I spent most of my early childhood in Fremont, California. Even as a young child, I was keenly aware of the fact that I differed greatly from my classmates. I looked nothing like them as I was one of the few South Asian kids in my class. The one factor that alienated me from my peers the most was my inability to speak English fluently. I was teased every time I stuttered or paused to think about what to say. Nepali was the mother tongue of both my parents and the language they were most comfortable speaking. It was only natural that it was also the first language I learned. Instead of embracing the details that made me different, however, I shunned them. Eventually, I only spoke in English, not realizing until much later that I was slowly forgetting Nepali. It must have been then that I took on the unofficial role as my mother's translator. As a shy child, it was often stressful having to explain what my mother meant to others. Although I hated it at the time, I believe the experience helped me understand at an early age how important it was to have others understand you.

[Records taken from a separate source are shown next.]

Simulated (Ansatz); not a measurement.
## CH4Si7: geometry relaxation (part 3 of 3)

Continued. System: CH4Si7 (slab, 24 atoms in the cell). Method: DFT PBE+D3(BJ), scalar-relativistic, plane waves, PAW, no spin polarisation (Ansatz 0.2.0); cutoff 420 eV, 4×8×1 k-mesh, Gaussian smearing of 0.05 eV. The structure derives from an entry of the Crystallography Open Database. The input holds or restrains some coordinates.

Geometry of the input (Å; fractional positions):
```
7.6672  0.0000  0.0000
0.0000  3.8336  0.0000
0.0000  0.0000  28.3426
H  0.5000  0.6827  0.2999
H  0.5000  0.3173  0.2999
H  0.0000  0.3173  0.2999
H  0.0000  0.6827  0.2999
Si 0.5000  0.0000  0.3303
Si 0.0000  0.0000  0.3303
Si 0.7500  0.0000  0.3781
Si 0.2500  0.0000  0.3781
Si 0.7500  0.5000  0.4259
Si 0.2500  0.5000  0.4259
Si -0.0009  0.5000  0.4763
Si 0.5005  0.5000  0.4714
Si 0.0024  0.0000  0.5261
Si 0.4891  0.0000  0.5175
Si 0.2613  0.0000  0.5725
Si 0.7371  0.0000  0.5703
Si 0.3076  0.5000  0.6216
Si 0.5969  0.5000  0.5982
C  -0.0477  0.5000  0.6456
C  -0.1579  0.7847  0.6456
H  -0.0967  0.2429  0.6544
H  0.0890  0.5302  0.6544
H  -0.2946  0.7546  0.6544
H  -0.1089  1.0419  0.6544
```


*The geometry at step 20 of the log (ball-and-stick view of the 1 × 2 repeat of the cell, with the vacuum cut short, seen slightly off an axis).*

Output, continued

I was 6 years old when we moved to Canada. I could not comprehend why we had to leave. After all, America was our home, was it not? Unfortunately, the only citizen in our family was my little sister Ahvasri who was only a toddler at the time. Moving to another place is something that always significantly changes your life; even more so when you move to another country. I found myself in a completely different situation- I was no longer part of the minority. In Surrey, British Columbia the majority of our neighbors were from Punjab, a region in India. That was not the only thing that changed, however. Being an engineer has been a dream of mine since I was a child. I wanted to be like my father and mother who had both originally gone to college for engineering (software and civil respectively). However, neither of them were engineers for long. In Canada, the poor job market forced my dad to take a job as a security guard as he struggled to find a job in his field. My mother, on the other hand, had been out of the industry for too long so she went back to school for nursing. These conditions weighed my family down with a huge financial burden. The ever increasing also rent forced us to move on several occasions. Consequently, I attended six different elementary schools. I was 11 when we finally moved back to the United States so that my father could do his Master's and get back into engineering.

Although we have finally come back to the country I have always considered home, life hasn't been easy. Since I don't have a green card, I am not allowed to have a job and the tuition most universities ask of international students is unbelievably high. On top of all that, there is the looming possibility of having to leave the country again. Despite all the struggles and the setbacks in my parents' careers, I have become even more determined to become an engineer as I remember the concern on my mother's face as my weary father came back from his night shifts every morning. I hope to become an environmental engineer and help the world use fresh water more efficiently.
siti hamsyah 2 / 2  
Mar 20, 2016   #2
Although I hated it at the time, I believed the experience helped me understand at an early age how important it was to have others understand you

I think this paragraph should be separated because it does not explain previous paragraph. so you can start a new idea here.
Being an engineer has been a dream of mine since I was a child. [...]

my opinion is ; you need to separate the paragraphs contained specific information. those are mixed, so the plot of your essay is complex.
the last paragraph should clearly state your achievement in academic field.
separate the paragraph which contains challenges and/or influences.
justivy03 - / 2,366 607  
Mar 21, 2016   #3
HI Kaustuvi, I must say the essay is well written, what I loved about it is, I'm like reading your biography in a summarized way. You didn't loose your reader in a boring life story, the details you stated, the elaboration and the sequence of the story is apt to the manner that the reader can follow through. For some reason though, I still find a few information that are somehow not necessary such as the lost of jobs and financial issues, but nevertheless, this are information that is vital in your essay and more importantly in answering the prompt.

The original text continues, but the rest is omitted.